Florida law makes using fake service dogs a criminal offense
FORT MYERS, Fla.- A new law could put someone in jail for using a fake service dog.
WINK News sat down with ADA advocate Michael Pierce who is legally blind. He uses a service dog, named Addy, to travel.
“I screamed,” said Pierce.
Pierce says he, and other ADA advocates, have been fighting for this bill for a long time.
“Think about the people who really need the dogs,” said Pierce.
If caught, someone could face up to 60 days in jail, along with a $500 fine. To figure out if the dog is real or fake, business owners can only ask two questions.
“The only questions that can really be asked of them are: is this a service animal and if so, what is this service animal trained to do?” said lawyer Jason Quick. “Once the person asserts this is a service animal, there’s really no way for a business owner to verify whether or not this is true.”
Hard, but not impossible.
“Probably the way this would come up is if the animal were to destroy property, attack someone or to be some type of incident, and it would be investigated,” said Quick.
Pierce says he knows the law will deter liars, and has advice on how to spot a fake.

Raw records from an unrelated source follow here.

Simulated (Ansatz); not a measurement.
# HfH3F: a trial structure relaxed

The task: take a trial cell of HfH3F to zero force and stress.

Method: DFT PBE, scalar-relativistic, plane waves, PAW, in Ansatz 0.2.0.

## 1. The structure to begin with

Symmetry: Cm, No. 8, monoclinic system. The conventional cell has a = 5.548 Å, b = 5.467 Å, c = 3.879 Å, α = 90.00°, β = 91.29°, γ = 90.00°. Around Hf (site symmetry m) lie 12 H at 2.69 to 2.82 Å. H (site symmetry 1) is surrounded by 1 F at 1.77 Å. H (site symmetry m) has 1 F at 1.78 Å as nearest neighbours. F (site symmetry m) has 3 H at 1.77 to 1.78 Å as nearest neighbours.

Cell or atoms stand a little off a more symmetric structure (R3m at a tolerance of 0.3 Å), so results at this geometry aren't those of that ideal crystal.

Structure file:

“If it’s very calm, and docile, and follows the commands it’s given, then it’s a trained service dog. If it’s barking, jumping around, then it’s probably not trained,” said Pierce.
The law was signed by Governor Rick Scott on June 11 and will go into effect on July 1.
It will also make it a second degree misdemeanor for business owners to prevent a disabled person from bringing a service dog inside.